He isn’t sober most of the times I’ve seen and interacted with him. It’s one of the main reasons I don’t think I can tell how old he is, long term drug abuse looks to have eaten away at him. Sometimes when we pass, I’ll catch something yelled about being high or being 'messed up’. He’ll have very animated conversations with himself on the bench right across the street from my apartment building balcony, where I’ redirect my attention to not feel like I’m imposing on a very dark moment for someone. I still can’t help but think about how quickly I’d start talking to myself were I alone and without most anything I needed for so long. Or how much I’d personally ache for company, even just human, respectful acknowledgement.
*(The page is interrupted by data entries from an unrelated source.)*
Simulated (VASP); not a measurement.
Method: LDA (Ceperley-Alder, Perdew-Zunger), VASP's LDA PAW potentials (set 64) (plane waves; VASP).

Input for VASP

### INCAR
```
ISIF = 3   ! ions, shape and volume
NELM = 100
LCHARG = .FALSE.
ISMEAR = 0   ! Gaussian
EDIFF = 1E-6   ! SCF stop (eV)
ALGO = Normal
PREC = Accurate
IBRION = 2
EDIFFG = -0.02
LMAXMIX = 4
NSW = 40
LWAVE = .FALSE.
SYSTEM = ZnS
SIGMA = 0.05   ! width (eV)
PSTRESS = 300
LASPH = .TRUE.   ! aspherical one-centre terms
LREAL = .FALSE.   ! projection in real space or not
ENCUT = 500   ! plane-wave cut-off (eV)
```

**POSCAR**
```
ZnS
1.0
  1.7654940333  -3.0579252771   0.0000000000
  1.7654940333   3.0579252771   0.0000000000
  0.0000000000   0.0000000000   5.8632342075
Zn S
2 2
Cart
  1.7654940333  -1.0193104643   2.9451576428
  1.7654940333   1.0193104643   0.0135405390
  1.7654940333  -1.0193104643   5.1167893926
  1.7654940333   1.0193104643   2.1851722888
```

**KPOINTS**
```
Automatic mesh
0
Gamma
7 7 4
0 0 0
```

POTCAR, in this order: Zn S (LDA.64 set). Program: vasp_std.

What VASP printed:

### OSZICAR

Yesterday he’d been on a trip for quite some time. From mid afternoon until 1 in the morning, he was on street corners screaming, cursing, swinging, falling, kicking, and cursing some more. On my walk I avoided him for the first time, not wanting that to be the moment I finally brought up homeless services with drug programs I’d found for him, and honestly not wanting to put myself through watching him laid out on the concrete, literally reaching out to people’s ankles as they passed. I also have had to face the reality that he many never want services or to get clean and I wasn’t ready to face that, not while he was like that.

Around midnight I got a text from my boyfriend, who was walking our dog, that 'Happy’, the name we just started using for this homeless man because we couldn’t ask for his name and probably wouldn’t get a comprehensible answer if we did, was yelling racial slurs at strangers passing him. He’d already sent my boyfriend a bouquet of dancing middle fingers once so my bf keeps his distance but updates me. When I went out on the balcony at around 1, he was on the far left street corner and seemed a bit less erratic. I thought that just as a young couple passed him and he tried to grab the man, then threw a punch as they both ran terrified. Immediately I grabbed for my phone, and while clenching it I stared at him, hoping I wouldn’t need to do what I’d never wanted to do, hoping that’d be the end of it. He proceeded to chase after the couple at full speed, and the look he made I couldn’t even describe beyond the pure determination that painted his face as he charged at the still running couple. I dialed 911. I told two operators what was going on, where I last saw him, but at that point he’d been out of my line of sight for over a minute. They said they’d send someone out, and at the time I felt like I had done the right thing, or at least the only thing I could do at that moment. Yet all night I’ve been anxious about the interaction he must have had with the police. I woke up sick to my stomach after a dream where he’d not survived the altercation, the one I called on him, and after not seeing him at all this morning, I feel really hopeless. If I don’t see him again, I’ll hope that’s a good thing but always know that I don’t know that, that he could very well be in a worse position because I didn’t think to call someone else or do something sooner, when he wasn’t already aggravated and violent. This whole situation has been weighing on me since he and I 'met’ when he first screamed, “Hi Princess,” and waved at me on my way to the store months ago.

I guess I just wrote this out because it’s hard to keep hold of my feelings and thoughts lately. They blur and fade before I can ever really get a good look at them, or are too forceful or strong to really comprehend. I’m scared for him and I’m scared that whatever literal or metaphorical hole I fear he is in, I’ve put him there. This is just one of those situations where I can do nothing and I may never know better what happened, and that really fucking sucks.